Our first big decision when we moved to L.A. was obviously where to live. We loved the beach and we loved Hollywood, but only knew the areas as tourists, and had to quickly decide what worked best for our family. With seven kids we needed a good-sized home and parking. We all craved a yard and wanted to be within walking distance of the city life.
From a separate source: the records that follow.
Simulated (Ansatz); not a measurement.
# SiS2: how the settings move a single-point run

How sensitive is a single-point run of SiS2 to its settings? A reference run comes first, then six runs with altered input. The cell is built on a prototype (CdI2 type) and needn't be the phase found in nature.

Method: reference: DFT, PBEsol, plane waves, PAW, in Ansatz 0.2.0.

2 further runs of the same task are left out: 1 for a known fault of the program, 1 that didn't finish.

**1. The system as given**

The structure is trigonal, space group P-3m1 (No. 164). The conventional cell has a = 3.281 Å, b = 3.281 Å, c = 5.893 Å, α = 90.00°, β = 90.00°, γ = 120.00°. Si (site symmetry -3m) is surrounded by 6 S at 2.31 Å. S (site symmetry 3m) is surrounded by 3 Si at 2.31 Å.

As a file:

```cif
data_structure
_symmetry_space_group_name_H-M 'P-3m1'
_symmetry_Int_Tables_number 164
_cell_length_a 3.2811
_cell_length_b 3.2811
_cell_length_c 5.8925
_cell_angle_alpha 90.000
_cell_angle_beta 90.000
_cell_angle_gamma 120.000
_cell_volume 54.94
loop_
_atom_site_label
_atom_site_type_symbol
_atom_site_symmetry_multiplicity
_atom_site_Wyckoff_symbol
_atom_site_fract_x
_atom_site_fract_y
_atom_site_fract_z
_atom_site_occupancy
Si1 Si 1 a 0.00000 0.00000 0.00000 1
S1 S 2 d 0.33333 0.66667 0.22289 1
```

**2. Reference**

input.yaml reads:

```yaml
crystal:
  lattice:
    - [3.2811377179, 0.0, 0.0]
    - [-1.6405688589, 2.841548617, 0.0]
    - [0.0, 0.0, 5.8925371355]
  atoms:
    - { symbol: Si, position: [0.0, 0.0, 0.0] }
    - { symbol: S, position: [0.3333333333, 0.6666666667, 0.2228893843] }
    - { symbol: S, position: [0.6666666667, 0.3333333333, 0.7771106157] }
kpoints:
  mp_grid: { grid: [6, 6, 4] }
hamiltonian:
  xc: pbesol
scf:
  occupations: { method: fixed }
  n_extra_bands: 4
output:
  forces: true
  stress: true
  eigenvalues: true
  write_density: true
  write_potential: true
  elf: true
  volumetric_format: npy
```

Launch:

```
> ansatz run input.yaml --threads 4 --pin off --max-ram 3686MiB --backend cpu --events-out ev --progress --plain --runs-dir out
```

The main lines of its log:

L.A. has so many great places to live. Silver Lake and Echo Park are exciting and eccentric. If we were younger and only had two kids, we'd be there. We fell in love with the beach lifestyle of Venice, but none of us are really good surfers. Malibu is one of the most beautiful places on the planet, but it's too far from the city. We were intrigued by Downtown Los Angeles, as it's clearly booming, but we had just left the greatest urban city in the world, so it made no sense to move to another downtown area. We thought about Hancock Park, which is lovely for families, but it's almost too nice for a crazy group like us. We considered buying a house in the Bird Streets neighborhood where Hollywood meets Beverly Hills, but the prices were high and things didn't seem like they were on the move there.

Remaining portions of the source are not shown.